The rapid rise of Uber and Airbnb, which have threatened the survival of traditional businesses, have attracted regulatory scrutiny everywhere in the world where their businesses are flourishing. Uber and Airbnb have disrupted the traditional taxi and hotel industries. And their potential for greater growth is still high. Microsoft SA enterprise & partners group lead Angela Gahagan says Uber exploits the prevalent technology of the day — smartphones and apps — to deliver a seamless experience for people who need transport.
Uber uses a mobile application to link drivers and customers.
San Francisco-based Airbnb is an online based business which connects home owners with people who want to rent homes — for days or weeks at a time.
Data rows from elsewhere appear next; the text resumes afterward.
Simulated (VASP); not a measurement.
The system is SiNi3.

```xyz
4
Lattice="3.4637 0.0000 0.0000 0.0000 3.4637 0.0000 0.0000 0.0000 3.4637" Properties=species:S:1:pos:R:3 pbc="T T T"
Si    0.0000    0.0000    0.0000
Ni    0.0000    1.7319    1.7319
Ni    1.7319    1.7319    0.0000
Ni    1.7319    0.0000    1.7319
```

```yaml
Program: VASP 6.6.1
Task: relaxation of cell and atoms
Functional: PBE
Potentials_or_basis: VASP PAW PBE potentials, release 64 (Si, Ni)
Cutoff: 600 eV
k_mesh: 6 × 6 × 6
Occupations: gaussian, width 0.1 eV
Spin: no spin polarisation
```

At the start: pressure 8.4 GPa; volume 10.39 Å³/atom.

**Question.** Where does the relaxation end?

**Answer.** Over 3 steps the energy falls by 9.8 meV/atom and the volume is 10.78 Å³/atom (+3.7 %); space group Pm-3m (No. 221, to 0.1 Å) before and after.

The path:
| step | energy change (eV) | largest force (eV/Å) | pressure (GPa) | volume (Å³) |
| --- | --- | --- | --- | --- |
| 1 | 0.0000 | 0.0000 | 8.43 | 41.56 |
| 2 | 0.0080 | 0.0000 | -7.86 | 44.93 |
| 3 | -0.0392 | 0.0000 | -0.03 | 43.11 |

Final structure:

Global research firm Gartner says the world economy has become ripe for digital disrupters, of which Uber and Airbnb are good examples.
Gartner explains that since such businesses exhibit "network effects — that is, their value increases with each new participant — they tend to form natural monopolies, but are challenged by very complex regulatory and marketplace dynamics, which makes them amenable to computational analysis."
Uber and Airbnb recently came under regulatory scrutiny in many cities where they operate. In the US, cities such as New York and Boston have noted the popularity of Airbnb and have assessed whether regulations are required. One of the areas of concern is the safety of renters, who may not be familiar with their surroundings.
During the festive season, Uber was severely criticised for charging exorbitant fares in some cities, while in New York it was partially suspended for refusing to hand over data from its customer base, in spite of its initial agreement to do so.
In Cape Town about 30 of its taxis were impounded because the drivers did not have the right permits to operate in the city.
Tamaryn Tesselaar of TNK Attorneys says the Uber controversy highlights a new compliance challenge likely to surface with mobile apps that connect consumers with service providers.
There is some uncertainty about the licensing category that an innovative service such as Uber should fall into, says Tesselaar. The National Land Transport Act makes provision for limited categories of vehicles which may obtain operating licences, she says.
According to Tesselaar, taxis associated with Uber would meet most of the requirements of a metered taxi, "save that [Uber] does not calculate its fares using a meter, which is required by the law. Instead the fare is calculated on a predetermined distance using GPS co-ordinates. Therefore, Uber model vehicles would not qualify for an operating licence," she explains in a statement.
While the law could be amended to accommodate this new form of fare calculation, Uber should in the meantime ensure that its partner drivers have metered taxi operating licences and use vehicles fitted with meters to calculate its fares, she says.
Customers should also be informed of the fare difference, and of which one will be used to bill them.
"I am certain that this interim measure would not have an impact on Uber’s bottom line," Tesselaar says.
"It’s just a clever, but lawful, way to remain compliant and ensure consumers are not left stranded after an impoundment."
According to Tesselaar, it is likely that more cases of a similar nature will arise as a growing numbers of apps come to market to connect consumers with service providers. Naturally, legislation often has to catch up with innovation.
Gartner stated last year that it expected significant disruptive digital businesses similar to Uber and Airbnb to be launched by 2017. The new businesses will be conceived by a computer algorithm. Gahagan says over the next few decades, digital disruption will move to reshape all of the world’s industries.
"Technology will help people make better use of their time, focus their attention and strengthen their relationships," she says.
For example, First National Bank (FNB) has exploited new technology using Microsoft’s Kinect motion-based sensing technology. It allows consumers to apply for accounts with a wave of the hand, using technology that is strategically positioned in front of select dotFNB stores. Users can select a desired account and an accompanying device, all without having to enter an FNB branch.
They are able to use this platform to apply for an FNB account outside normal banking hours, one of the conveniences of online interfacing, Gahagan says.